Weathering The Storm

What really is a hurricane? The common man might call it a huge storm. Science majors might call it a low-pressure circulation of tropical rains due to the Coriolis effect. On the other side of the world they’d call it a typhoon, or whatever “hurricane” is in Vietnamese. To people living in a hurricane’s path, however, it’s a potential assassin, home-wrecker, and plunderer.

I’m a born and raised Floridian. I went through Andrew in 1992 and later moved to the other coast, where Charley ripped us a new one last year. I’ve been through dozens of others, but these were the big ones.

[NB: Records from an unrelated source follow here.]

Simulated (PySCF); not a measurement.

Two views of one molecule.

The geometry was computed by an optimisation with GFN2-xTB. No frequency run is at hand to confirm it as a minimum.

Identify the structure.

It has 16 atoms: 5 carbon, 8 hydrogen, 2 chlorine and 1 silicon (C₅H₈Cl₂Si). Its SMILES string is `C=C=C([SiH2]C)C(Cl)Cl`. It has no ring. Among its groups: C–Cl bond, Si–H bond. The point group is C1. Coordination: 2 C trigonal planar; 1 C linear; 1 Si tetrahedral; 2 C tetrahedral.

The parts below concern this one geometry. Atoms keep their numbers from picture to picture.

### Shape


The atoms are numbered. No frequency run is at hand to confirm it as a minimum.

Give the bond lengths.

But what really causes such a destructive phenomenon? Meteorology 101, here we go: A tropical wave is a baby hurricane, which comes off the African coast usually sometime between June and November. As a bratty toddler it becomes a tropical depression, with winds of 38 mph or less. When it reaches its surly adolescence it is a tropical storm – 39 to 73 mph – which can cause a lot of damage but generally isn’t tried as an adult. The Al Capone of tropical storms is a hurricane, with sustained winds of 74 mph and up. A little more than twice that makes a Category 5 storm, strong enough to destroy absolutely everything in its path. Stick your head out of a car going 75 mph and that’s the lowest degree of hurricane. Like, whoa.

Where do they get the names – sometimes cosmopolitan, sometimes a little weird – for these hurricanes? In the Atlantic, storms are named by the World Meteorological Organization. They alternate boys’ and girls’ names (without the letters Q,U,X,Y, and Z) in a six-year rotation. The first name alternates between boys’ and girls’ names every other year (Alex, Bonnie 2004, Arlene, Bret 2005). Names like Ophelia and Odette pop up because three “O” names are pretty difficult to find, and names like Ernesto and Philippe are there to satisfy the Hispanic and Haitian populations in the Atlantic. I think we should follow the Australians and name them after politicians – a lot of wind, they go in circles, and who knows what they’ll mess up next?

Does it really matter what it is like for all the people living in the aftermath of Katrina right now, since Hamilton is a cozy little place far away from disasters such as this? Imagine a situation where you walk out of your room and there’s water up to your ankles. You walk outside and there’s an oak tree four feet in diameter crushing someone’s roof or lying across the road, blocking all road access. You can’t cook for yourself because there’s no electricity, and you can’t go out for a bite because every restaurant is either closed or lacking electricity. You can’t drive because there are no traffic lights working, and all your favorite radio stations are dead air because there are no towers. Ditches are overflowing, forming a current in your street that’s filled with snakes and sewage, and it’s dangerous to wade through to look for your lost pet because of all the downed telephone poles in close proximity.

We see a thing like this on TV and curse at its magnitude, but those curses are far more common when you’re sitting in your dark house, stepping on broken glass and coming face-to-face with birds – yes, like pigeons – taking refuge because their nests have also been destroyed. If you’re lucky, there’s unclean water in the pipes for a cold shower.

This doesn’t even take into account all the destroyed state parks, the destroyed thousand-year-old canopies of outlying islands, the fallen historic lighthouses, or an island now split into two different land masses at the point the eye hit.

Now that you’re acquainted with the mobsters of the oceans, I hope this will inspire you to try to fix the damage hurricanes do. Even if you’re not directly affected by disasters like this, imagine yourself in those situations and what millions of people are going through right now, and find out what you can do to help.

The COVE will be offering several opportunities for us all to do a small part, and I hope this little tableau will encourage you. I know I couldn’t have lived without help from faraway places.